My introduction to the saints dates back 50 years to my encounter with Dorothy Day, founder of the Catholic Worker, with whom I worked during the last years of her life. She herself has been proposed for canonization and is now officially on the first rung of this process, a declared Servant of God. Many suppose that she would have objected to this. After all, she is supposed to have said, “Don’t call me a saint. I don’t want to be dismissed that easily.”
This remark represented more than the humility one might expect from any actual saint. She knew that most people regard saints as perfect people—close to God, but not entirely relatable to ordinary humans. As she once told me, “When they call you a saint it means that you are not to be taken seriously.”
Yet Dorothy Day took saints extremely seriously. Her speech was constantly populated by figures like St. Francis, St. Teresa of Ávila and her favorite, St. Thérèse of Lisieux. They were friends and companions, those who had found a way to live a Christ-centered life in their own time, and who challenged us to do the same.

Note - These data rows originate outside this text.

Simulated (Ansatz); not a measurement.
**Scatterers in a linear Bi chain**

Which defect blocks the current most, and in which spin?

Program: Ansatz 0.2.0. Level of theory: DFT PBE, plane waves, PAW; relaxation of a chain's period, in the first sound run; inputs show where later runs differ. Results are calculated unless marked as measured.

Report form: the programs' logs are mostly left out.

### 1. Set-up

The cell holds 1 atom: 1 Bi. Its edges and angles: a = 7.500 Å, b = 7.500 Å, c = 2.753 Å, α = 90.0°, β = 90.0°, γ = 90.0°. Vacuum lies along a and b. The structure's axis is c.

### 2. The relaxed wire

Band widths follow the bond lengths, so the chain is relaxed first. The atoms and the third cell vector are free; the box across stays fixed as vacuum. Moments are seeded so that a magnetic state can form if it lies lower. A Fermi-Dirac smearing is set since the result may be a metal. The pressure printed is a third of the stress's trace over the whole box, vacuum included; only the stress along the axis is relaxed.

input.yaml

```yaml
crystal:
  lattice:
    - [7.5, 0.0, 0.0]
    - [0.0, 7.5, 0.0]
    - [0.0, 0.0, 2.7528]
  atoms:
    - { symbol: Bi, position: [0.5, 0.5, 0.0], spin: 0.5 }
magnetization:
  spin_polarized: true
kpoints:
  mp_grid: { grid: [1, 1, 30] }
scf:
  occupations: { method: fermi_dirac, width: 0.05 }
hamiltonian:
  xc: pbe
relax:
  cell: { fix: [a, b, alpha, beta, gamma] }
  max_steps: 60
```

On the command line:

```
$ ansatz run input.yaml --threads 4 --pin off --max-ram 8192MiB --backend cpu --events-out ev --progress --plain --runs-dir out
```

There is something of the saint in all of us
Yet, if Dorothy didn’t want to be called a saint, she certainly wanted to be one. Right away, this reflected the distinction between the relatively small number of official saints—the tip of the iceberg, so to speak—and the vast numbers of “ordinary saints,” including those known only to God. A saint was not simply someone in a stained-glass window or the name of a church. The saint, she said, “is the holy man, the ‘whole man,’ the integrated man. We all wish to be that.” She believed we are all “called to be saints,” as St. Paul said, “and we might as well get over our bourgeois fear of the name. We might also get used to recognizing the fact that there is some of the saint in all of us. Inasmuch as we are growing, putting off the old man and putting on Christ, there is some of the saint, the holy, the divine right there.”
If that is the case, we should look for inspiration not only to the canonized saints, the spiritual prodigies held up by the church for veneration. There are many all around us, perhaps not likely to pass through the canonical eye of a needle, in whom we could yet recognize “some of the saint…right there.”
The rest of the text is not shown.